It wasn’t too long ago SSD’s were the realm of the power user; drives were small and expensive – but fast as hell. Fortunately, prices (and performance) have improved considerably, with most gamer’s considering an SSD an essential piece of kit. Unfortunately, while the pricing and performance of drives has improved, we’re about hitting the limits of what SATA 3 6GB/s is capable of. Luckily, the Kingston’s HyperX Savage has a few tricks up its sleeve to separate it from the other SSD’s on the market.
The Kingston HyperX Savage ships in four capacities, ranging from just 120GB to a tasty 960GB. Kingston also provide users the option to purchase an Upgrade Bundle Kit (the version we were sent for review) or just the Solid-State Drive. The Upgrade Bundle comes with the SSD, but also a USB 3.0 enclosure and USB 3.0 cable, a SATA cable, a HyperX-branded screw driver (which looks a little bit like a pen!), a sticker, mounting screws and finally Acronis True Image.
Because of the relatively small pricing difference between the HyperX Savage’s base model and upgrade kit, we advise you to go for the more expensive option; unless you absolutely don’t need the either the enclosure, cables or software (say you’re going to use it on a console, or say a notebook).

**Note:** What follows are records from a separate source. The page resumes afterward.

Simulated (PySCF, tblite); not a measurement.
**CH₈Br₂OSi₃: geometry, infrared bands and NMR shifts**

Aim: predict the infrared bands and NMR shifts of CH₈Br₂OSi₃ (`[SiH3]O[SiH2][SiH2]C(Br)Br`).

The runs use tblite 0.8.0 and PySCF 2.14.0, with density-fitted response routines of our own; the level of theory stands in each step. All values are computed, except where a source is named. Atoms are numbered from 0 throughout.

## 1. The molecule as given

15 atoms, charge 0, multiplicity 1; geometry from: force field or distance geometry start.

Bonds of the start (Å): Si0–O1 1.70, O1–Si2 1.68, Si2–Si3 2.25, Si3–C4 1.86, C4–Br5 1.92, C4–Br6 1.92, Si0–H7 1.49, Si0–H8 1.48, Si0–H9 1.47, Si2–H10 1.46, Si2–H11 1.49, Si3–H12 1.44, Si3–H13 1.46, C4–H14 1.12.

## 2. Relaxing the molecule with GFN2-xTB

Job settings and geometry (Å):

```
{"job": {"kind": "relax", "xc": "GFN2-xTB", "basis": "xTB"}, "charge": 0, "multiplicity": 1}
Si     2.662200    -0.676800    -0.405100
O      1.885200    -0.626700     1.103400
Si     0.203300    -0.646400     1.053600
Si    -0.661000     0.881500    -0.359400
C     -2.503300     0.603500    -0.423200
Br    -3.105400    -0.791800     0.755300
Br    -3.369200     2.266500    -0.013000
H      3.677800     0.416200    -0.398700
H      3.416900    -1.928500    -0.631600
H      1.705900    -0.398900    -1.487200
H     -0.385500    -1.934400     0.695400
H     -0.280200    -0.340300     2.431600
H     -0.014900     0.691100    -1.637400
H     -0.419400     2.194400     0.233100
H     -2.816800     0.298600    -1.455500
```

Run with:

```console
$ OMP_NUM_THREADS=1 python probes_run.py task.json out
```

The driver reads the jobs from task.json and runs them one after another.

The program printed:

First impressions when we opened the box (which boasts a Read speed of 560MB/s and a Write speed of 530MB/s in the top corner) were positive – the contents (particularly the SSD) looked damn impressive. The bold and brash black, red and chrome color scheme of the SSD makes it stand out, and looks damn pretty when sat inside your rig (particularly with lighting). Moving to the enclosure, it’s about an inch bigger than the SSD itself. The back slides off (there’s a locking mechanism on the rear to prevent it accidentally coming off) and then you simply insert the SSD similar to putting a battery into a smartphone. As is typical for such enclosures, there is only a USB 3.0 port, which provides both powers and sends data to the drive. HyperX’s enclosure lacks the same color scheme of the SSD, and instead has a kind of gun metal finish on the top, with the bottom being finished in simple black plastic.
Moving away from the looks and packaging and focusing on the performance and hardware, the Hyper X Savage utilizes the Phison PS3110-S10 controller, a four-channel processor with enterprise-class end-to-end data protection. The Taiwanese corporation certainly aren’t new to the world of SSD controllers, but prior to the S10, Phison typically targeted the value oriented segment of the market.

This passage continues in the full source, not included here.